Me and a friend wrote a small VM to run Clojure. We designed a costum bytecode based on LuaJit [1] for it and a compiler in Clojure to compile Clojure to that Bytecode.

We had to versions of the VM originally in pre-1.0 Rust but that was always breaking. Then we wrote it in C [3].

For those interested in the GC, we use the OpenSource 'Memory Pool System' [2] originally designed for Dylan.

Its very nice incremental GC system. It fairly simply use, you basically just implement a couple functions related to parsing your objects and the MPS gives you a neat incremental GC for free. Lots of other neat features that are easy to use out of box.

Originally I wanted to write a simple JIT for it but I never actually did it.

[1] https://github.com/clojit/clojit-doc/blob/master/Bytecode%20...

[2] https://www.ravenbrook.com/project/mps/

[3] https://github.com/clojit/clojit-cvm



Nice! I hope you will consider moving back to Rust when things have stabilised. Cross-platform compilation is much easier in Rust than in C. I think it's one of the big factors driving developers to it along with memory safety.

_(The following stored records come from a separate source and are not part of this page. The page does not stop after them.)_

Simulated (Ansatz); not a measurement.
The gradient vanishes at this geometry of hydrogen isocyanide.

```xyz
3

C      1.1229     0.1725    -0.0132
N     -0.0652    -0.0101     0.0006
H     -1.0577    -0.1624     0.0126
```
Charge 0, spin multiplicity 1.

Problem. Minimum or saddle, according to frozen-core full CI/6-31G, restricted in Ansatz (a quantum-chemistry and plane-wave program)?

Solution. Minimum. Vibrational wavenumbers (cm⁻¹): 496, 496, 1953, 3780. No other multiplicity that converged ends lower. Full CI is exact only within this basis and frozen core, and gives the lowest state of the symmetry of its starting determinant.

I would but I not really working on this anymore. There are some issues with MPS and Rust that we never fully figured out. MPS relies on scanning stack points and scaning the registers, some of those default function might not totally work with Rust.

We never figured out what the right approch was.

But there are defently very nice things you can do with Rust. The Servo team has to solve some of the same issues with and they have some interesting blogposts about memory managment.